In a sweeping crackdown on the so‑called Telegram marketplace ecosystem, the messaging giant has banned Huione Guarantee (also known as Haowang Guarantee) and Xinbi Guarantee, disrupting marketplaces that collectively processed more than $35 billion in USDT‑denominated transactions, according to a new report by TRM Labs.
These forums offered escrow and laundering services to cybercriminals and scam syndicates, including those operating pig‑butchering schemes.
Telegram’s move came in response to blockchain analytics firm Elliptic's investigation, which exposed the massive scale of Huione Guarantee: a Chinese‑language marketplace that had operated for years, facilitating fraud tools, stolen data, and illicit escrow services.
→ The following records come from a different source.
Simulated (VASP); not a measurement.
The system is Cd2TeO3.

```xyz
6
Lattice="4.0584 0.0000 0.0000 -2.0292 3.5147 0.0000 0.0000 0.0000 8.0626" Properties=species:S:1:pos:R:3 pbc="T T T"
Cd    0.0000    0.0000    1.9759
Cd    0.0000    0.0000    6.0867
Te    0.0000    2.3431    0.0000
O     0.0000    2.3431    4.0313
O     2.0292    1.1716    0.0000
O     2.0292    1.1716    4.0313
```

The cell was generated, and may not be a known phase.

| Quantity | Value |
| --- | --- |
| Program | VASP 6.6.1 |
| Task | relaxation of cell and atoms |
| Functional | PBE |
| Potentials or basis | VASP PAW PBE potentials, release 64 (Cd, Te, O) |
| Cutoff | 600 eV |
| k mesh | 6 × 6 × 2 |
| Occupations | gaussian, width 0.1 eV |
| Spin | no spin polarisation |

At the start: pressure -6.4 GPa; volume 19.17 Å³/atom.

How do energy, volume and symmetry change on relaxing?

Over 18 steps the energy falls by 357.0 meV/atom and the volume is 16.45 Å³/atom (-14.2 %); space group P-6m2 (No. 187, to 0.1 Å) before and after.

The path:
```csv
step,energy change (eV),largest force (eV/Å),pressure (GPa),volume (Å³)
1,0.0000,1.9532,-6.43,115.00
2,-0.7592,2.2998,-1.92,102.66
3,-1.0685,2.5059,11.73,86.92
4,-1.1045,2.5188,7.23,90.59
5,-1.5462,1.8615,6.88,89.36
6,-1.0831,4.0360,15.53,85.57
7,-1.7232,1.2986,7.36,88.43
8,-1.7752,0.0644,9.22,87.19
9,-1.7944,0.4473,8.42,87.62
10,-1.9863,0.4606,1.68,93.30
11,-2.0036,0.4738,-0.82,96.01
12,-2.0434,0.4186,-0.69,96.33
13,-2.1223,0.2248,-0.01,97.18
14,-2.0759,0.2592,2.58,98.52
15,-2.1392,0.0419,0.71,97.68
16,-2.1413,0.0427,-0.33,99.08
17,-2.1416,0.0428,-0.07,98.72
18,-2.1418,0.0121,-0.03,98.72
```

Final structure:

Yet while the ban shuttered these major platforms and deleted thousands of channels and aliases, it did little to stifle overall ecosystem activity.
Instead, according to the TRM Labs report, transaction volume quickly shifted to Tudou Guarantee, a Telegram‑based platform in which Huione Group already held a stake.
Huione Guarantee’s volumes plunged by 50% from their 2024 peak, but Tudou saw a 70-fold increase in daily inflows, signaling a strategic migration of activity. Within days, Tudou’s user base and daily USDT volume neared the levels previously handled by Huione Guarantee, the report said.
Elliptic also identified more than 30 alternative guarantee platforms gaining traction in the wake of the purge, according to the report in May.
Xinbi Guarantee, banned the same day as Huione, rebounded quickly and saw a 90% surge in daily inflows after reappearing on Telegram under the same ID.
U.S. crackdown increases
Meanwhile, U.S. regulators ramped up the offense on Huione.
In early May, FinCEN issued a proposed Section 311 rule designating Huione Group a financial institution of primary money‑laundering concern. The rule cited at least $4 billion in illicit proceeds laundered from cyber heists, pig‑butchering fraud, and crypto scams between August 2021 and January 2025.
U.S. authorities escalated enforcement, naming Huione Group a money-laundering threat and sanctioning affiliated wallets and vendors. Later that month, OFAC imposed sanctions on Funnull Technology and two crypto wallets linked to Huione Group for facilitating pig‑butchering scams resulting in over $200 million in losses.
Despite the dismantling of its most visible back‑end, Huione Pay, the Group’s Cambodia‑based payment service provider, continues operations. The Huione umbrella also includes a crypto exchange and its own stablecoin, USDH, launched in an effort to evade restrictions tied to third‑party tokens like USDT.